Here’s why this important:
The mission and vision of your church will influence the type of pastor you call.
In one way, the location of your church (urban, suburban, or rural) will naturally influence the type of pastors who will submit an application or be open to considering serving your church. Differently, your church’s mission, worship style, and philosophy of ministry will also influence what type of pastor you hire.
Here’s what else to keep in mind:
What is your church’s vision for the future?
For the answer to this question, your search committee needs to take stock of where you’re at and what type of pastor you need to help you get to where you want to go. When your team is armed with this information, then they’ll be in a better position to define what type of pastor can help your church fulfill its mission, which leads me to the next point.
#5 – Know who you’re looking for
Creating a job description is one of the first big tasks your search committee will need to complete.
Don’t treat this as a simple task to complete.
This job description is so much more than a random posting on a church staffing website. This description stakes a claim about your church and the type of pastor your church is seeking. What is more, the description you create will also influence the kind of candidates who apply.
When creating the job description or ministry profile, here are specific things you want to include:
Personal, familial, and spiritual characteristics
Job (pastoral) expectations
Philosophy of ministry
Ideal ministry setting
Personal testimony and call to ministry
Don’t rush this process—your search committee won’t be able to complete this in one evening. For a lot of this information, if your church is affiliated with a denomination or network, then you can lean on your network for input.

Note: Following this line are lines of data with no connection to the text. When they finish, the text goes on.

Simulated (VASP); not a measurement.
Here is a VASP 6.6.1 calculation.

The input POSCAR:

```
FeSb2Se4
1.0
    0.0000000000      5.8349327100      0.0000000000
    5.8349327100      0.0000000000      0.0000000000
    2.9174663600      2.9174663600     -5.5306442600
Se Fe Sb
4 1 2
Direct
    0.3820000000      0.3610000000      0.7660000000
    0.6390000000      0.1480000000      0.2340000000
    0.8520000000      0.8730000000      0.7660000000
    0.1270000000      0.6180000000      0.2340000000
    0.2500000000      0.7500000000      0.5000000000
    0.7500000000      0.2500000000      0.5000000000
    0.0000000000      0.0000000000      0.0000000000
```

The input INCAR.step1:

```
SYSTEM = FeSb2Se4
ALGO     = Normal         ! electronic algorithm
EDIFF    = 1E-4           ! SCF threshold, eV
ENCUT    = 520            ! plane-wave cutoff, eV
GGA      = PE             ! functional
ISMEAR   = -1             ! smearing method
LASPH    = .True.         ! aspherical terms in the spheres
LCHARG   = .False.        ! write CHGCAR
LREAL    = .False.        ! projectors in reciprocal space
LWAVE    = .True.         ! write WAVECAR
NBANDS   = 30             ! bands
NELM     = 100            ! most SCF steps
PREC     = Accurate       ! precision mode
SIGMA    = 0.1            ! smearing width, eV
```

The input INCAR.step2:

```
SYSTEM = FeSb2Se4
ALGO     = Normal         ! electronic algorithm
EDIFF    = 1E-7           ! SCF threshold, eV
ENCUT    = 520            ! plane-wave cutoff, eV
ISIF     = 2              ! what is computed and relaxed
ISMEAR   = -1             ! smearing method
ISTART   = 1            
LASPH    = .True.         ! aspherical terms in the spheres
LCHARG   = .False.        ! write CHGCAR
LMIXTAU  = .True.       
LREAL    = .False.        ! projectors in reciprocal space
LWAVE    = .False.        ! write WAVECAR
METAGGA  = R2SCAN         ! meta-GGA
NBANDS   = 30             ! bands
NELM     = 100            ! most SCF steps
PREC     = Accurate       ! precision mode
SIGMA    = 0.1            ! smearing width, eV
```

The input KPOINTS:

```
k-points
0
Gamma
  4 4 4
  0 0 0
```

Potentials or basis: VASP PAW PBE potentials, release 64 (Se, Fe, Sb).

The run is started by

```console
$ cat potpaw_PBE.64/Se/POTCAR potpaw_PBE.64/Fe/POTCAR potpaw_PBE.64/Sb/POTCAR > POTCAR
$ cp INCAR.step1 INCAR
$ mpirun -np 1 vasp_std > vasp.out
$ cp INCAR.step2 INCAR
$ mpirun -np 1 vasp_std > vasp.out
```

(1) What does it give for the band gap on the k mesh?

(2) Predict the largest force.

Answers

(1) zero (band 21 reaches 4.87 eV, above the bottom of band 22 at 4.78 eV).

Keep in mind the future of your church. For example, if your church needs help breaking the 200 barrier, then it’s ideal to find a pastor who has experience doing this.
Know what else?
Depending on the size of your church, you’ll need to be careful of what type of pastor you call. For example, it’ll be difficult for a pastor of a 200-member church to lead a church of 2,000. Can he or she learn how to do this? Sure. Unless you have the time or a transitional plan in place where your current pastor will mentor the next pastor, then prayerfully move forward if your committee “believes” a candidate may fit the bill.
Here’s a different side of this coin to consider:
A pastor transitioning from a solo situation to a team or a team to a solo situation may struggle.
The skills anyone needs—including pastors—to work with or without a team are different. If someone is skilled at being a solo pastor, then he or she will need time, resources, and support to learn how to work well with a team.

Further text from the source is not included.